When celebrity restaurateur and Iron Chef Gauntlet star Jason Dady announced that he was hard at work transforming the main Fado space into taco joint Chispas, it seemed like those plans had changed. But turns out FBR was quietly in the works in the pub’s basement space.

On November 16, the group finally revealed that that the concept was upscale speakeasy DuMont's Down Low, now open to the general public. According to a release, the bar specializes in whiskey, serving more than 70 labels. The focus on whiskey is reflected in the decor, which is scattered with Texas whiskey barrels throughout. 

Guiding the cocktail program is Nick Gonzales, formerly of Gibson Street Bar and The Wheel. Expect high-octane drinks like the Double Barrel with High West double rye, overproof run, sloe gin, Cynar, lemon, and grenadine and the Charlotte with Plantation rum, Xicaru mezcal, Peychaud’s, angostura bitters, lime, and honey.

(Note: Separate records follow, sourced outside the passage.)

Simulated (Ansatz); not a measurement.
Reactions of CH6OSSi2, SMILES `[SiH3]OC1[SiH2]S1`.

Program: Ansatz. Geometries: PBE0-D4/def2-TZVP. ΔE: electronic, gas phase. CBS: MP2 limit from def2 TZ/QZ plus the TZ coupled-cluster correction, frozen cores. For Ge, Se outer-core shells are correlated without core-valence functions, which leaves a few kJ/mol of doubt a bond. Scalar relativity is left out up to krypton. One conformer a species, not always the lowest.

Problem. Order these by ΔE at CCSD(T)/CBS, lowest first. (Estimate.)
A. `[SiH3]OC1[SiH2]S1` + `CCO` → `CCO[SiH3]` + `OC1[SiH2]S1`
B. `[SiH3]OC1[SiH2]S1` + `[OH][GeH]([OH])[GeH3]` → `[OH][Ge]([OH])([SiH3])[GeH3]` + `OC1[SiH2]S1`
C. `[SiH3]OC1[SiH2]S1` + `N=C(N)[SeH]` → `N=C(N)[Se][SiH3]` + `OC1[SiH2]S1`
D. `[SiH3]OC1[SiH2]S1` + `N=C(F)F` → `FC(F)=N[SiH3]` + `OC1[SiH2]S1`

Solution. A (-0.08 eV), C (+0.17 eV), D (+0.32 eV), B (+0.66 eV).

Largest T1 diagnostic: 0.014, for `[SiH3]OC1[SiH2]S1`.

There’s also The Blanche, a gingery vodka drink with beet and jalapeño named after the bar’s namesake, Blanche DuMont. The infamous Austin figure was one of the most successful madams operating brothels in Austin’s 19th century red light district known as Guy’s Town. Her original address is now the location of nightclub Oilcan’s, formerly Oilcan Harry's.

As for the Down Low part of the name, the general slang meaning of the phrase — not to mention the subterranean location — goes a long way towards explaining it. But the common usage in the LGBTQ community is likely to raise a few eyebrows in Austin’s unofficial “gayborhood.”